The financial services industry has been notoriously slow to adapt to the evolving technology landscape and its customers' digital demands. In yet another twist to a modern tale, it was recently revealed that it was consumers who were leading yet another round of disruption in the banking and insurance sectors.
A report by Fujitsu financial services showed that 39% of the UK residents it surveyed would consider leaving their providers if they do not offer up-to-date technology. A fifth of respondents also said they would consider obtaining banking or insurance services from potential disruptors such as Google, Amazon or Facebook.
These changes in customer attitudes will unlock a wealth of opportunities for those who lead the technological change. However, they will also act as a massive wake-up call to traditional companies, which are running the risk of appearing irrelevant to digitally obsessed citizens. Consumers expect all services to which they subscribe to have an open communication channel that allows them to engage at the push of a button.

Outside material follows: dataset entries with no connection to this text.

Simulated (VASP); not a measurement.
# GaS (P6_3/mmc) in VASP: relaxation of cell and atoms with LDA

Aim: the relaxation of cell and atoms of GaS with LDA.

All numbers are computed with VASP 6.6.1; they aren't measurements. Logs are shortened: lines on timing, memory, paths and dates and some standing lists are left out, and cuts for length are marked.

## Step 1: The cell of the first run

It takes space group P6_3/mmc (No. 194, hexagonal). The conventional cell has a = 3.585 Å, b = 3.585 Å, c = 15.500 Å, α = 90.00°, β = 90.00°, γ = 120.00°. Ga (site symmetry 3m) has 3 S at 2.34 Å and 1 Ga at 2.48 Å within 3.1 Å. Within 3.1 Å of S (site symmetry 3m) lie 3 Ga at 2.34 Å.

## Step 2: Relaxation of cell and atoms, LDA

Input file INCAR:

Our constant quest for convenience and collective expectations of instant gratification, where everything is just a click away, are increasing the technological pace. The digital demands of consumers are now driving technology forward when it was often thought to be the other way around.
The term "fintech" is increasingly being used to describe the tech start-up scene that is disrupting the financial sector. There is a realization that we need to speed up the processing time of mobile payments, loans and money transfers, for example, to drag the cautious industry into the 21st century.
With 81% of European households now online, it shouldn't be too much of a surprise that digital adoption of almost everything is gathering pace. Our smartphones hold the key to our entire lives, and this rapidly growing Hard Trend is only going to continue. A cab or a hotel room is available at the push of a button. Meanwhile, we can access reviews of restaurants or even bottles of wine just by pointing a phone at them; why shouldn't we be able to apply this technology to everything else?
You could be forgiven for asking: What about those who do not have a bank account? Are we unwittingly creating a divisive society? This fear is definitely not unfounded. However, I have worked with ...a number of fintech companies on the African continent that are bringing unparalleled innovations to the unbanked, who have traditionally been ignored.
Lowering the traditional barriers for consumers to remove financial exclusion is allowing fintech to be a key facilitator in the economic growth of Africa. No secret formula can be replicated across multiple countries, and the key to any form of disruption is developing a full understanding of the unique cultural nuances of a market and how its people interact with services.
Uber and Airbnb famously disrupted industries by eliminating universal customer pain points, offering users new value and convenience, and directly helping people find what they want fast. The future disruption of the financial industry is no different as technological change continues to drive consumer expectations.
Gartner recently reported that it believed that by the end of 2019, 25% of retail banks will use start-up providers to replace legacy online banking systems. Once again, the problem is with legacy vendors being too slow to react to the consumer requirements and demands around digital banking.
A new generation of providers is beginning to solve customers' frustrations and create opportunities. We are now moving further into this digital transformation where exponential change is creating endless possibilities. Ironically, the overprotective caution adopted by legacy leaders will ultimately be their downfall.
We often talk about how technology is disrupting industries, and this appears to have negative connotations. The truth is that it is consumers who are growing impatient with traditional institutions that are still desperately clinging to the old way of doing things. These users now have very high expectations from services, and their digital demands are increasing.
If every person with a smartphone has the same questions -- Why didn't a cab driver think of Uber? Why didn't Barnes & Noble think of Amazon? Why didn't Blockbuster think of Netflix? And why didn't Marriott think of Airbnb? -- then why are businesses not adopting an Anticipatory Organization™ Mindset by identifying the Hard Trends that will happen and using that knowledge to act on the best new opportunities?
Technology famously works best when it solves real problems and delivers better services to bring businesses and customers closer together. Businesses need to wake up and see the new game-changing opportunities or face losing their customers to rivals that have a better way to identify their customers' unmet present and future needs.